Confusion Corner: Forging a unique path outside of older sibling’s footsteps

As the youngest sibling in my family, with an older brother responsible for the majority of my scarring childhood memories, I always wanted to be the one to do something completely  new and original. Imagine my dismay when my brother graduated from the College of William and Mary in 2007, and I fell in love with the very school I had been trying so hard to avoid. Contrary to what my conscience and reason insisted upon, two years after his graduation I swallowed the few remnants left of my pride and embarked on my own College experience, fearing that it would be no different from the one my brother had lived through just a few short years before.

When I arrived on campus that brutally hot August day in the summer of 2009, my goal was to do everything my brother had never done. My first task was to sign up for sorority recruitment and join a Greek organization my brother still teases me about each and every single day. The second was to join all the activities he had never tried, so I signed up for Club Tennis, Cupcakes for a Cause, Net Impact, Tribe Ambassadors and every other club not remotely similar to his interests. Regrettably, my plan to avoid my brother’s experience would not be as successful as I had hoped.

My plan was to live in the best on-campus housing and to send my brother constant pictures of my much more spacious dorm room. Unfortunately, my brother had been the first generation of students to live in the newly built Jamestown dorms, making my freshman housing expectations significantly higher than the Botetourt dorm I was assigned to. And while I could never inhabit the Dillard Complex my brother had told so many ghost stories about, I have spent three of my four years at the College living no more than 200 feet away from his dorm.

Academically, I wanted to be the smartest sibling, but by sophomore year, I had the same GPA my brother had graduated with. It also did not help that much like him, I seemed to prefer history and psychology courses, which I then forced myself to avoid as long as possible. The fact that professors and past staff recognized me as “Leo’s little sister” was also discouraging — as a freshman in college, “little sister” was the last nickname I wanted to be assigned.

Luckily, by the end of freshman year, I had an incredible realization. Despite the few reminders of my brother’s own time here at the College a short few years ago, our experiences could not have been more different. His undertakings of sneaking into the Wren Crypt and crawling through steam tunnels were not ones I could imitate — the entrances were bricked off during my freshman year — but I was able to find an infinite number of other traditions I could call my own. Because of our different personalities, we got involved in different things, and in turn we came to love the College for our very own reasons. He complained the College was too small and told me I should have gone to the University of Virginia, but I felt confident the student body was not a single student too large or too small. While he complained there was never any parking, I soon realized I was much more successful in terms of the number of parking tickets I’ve collected. He complained about the lack of food, while I spent the majority of the money in my food bank on Wawa lattes.

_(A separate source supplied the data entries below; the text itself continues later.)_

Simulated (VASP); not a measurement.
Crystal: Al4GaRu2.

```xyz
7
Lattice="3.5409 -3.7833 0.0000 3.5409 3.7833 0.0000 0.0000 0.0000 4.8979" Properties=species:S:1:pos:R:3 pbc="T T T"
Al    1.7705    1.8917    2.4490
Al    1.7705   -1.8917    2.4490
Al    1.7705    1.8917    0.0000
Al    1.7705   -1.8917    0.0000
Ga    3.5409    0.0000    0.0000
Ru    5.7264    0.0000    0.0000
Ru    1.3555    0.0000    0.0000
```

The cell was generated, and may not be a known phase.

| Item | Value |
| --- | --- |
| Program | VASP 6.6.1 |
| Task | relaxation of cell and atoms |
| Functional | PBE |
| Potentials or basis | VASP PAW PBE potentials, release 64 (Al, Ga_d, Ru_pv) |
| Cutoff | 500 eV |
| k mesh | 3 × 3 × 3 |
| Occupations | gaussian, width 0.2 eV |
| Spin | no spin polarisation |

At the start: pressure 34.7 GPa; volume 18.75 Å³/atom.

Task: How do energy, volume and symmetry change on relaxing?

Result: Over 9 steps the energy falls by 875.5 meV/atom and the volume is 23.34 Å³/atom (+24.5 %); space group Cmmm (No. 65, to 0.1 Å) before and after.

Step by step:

So here I am, with a few short months left to go, and three years of wonderful memories now behind me, and I now see that there was not a single morning I wished I had made a different decision. And much like my brother, if I had a slightly younger sibling, I would tell them the same thing: Don’t go to my graduation, because you may just fall prey to the very same love at first sight.

Dasha Godunova is a Confusion Corner columnist whose 11-year-old stepbrother has already assured her that he will be attending the College because “that’s where all your cool friends come from.”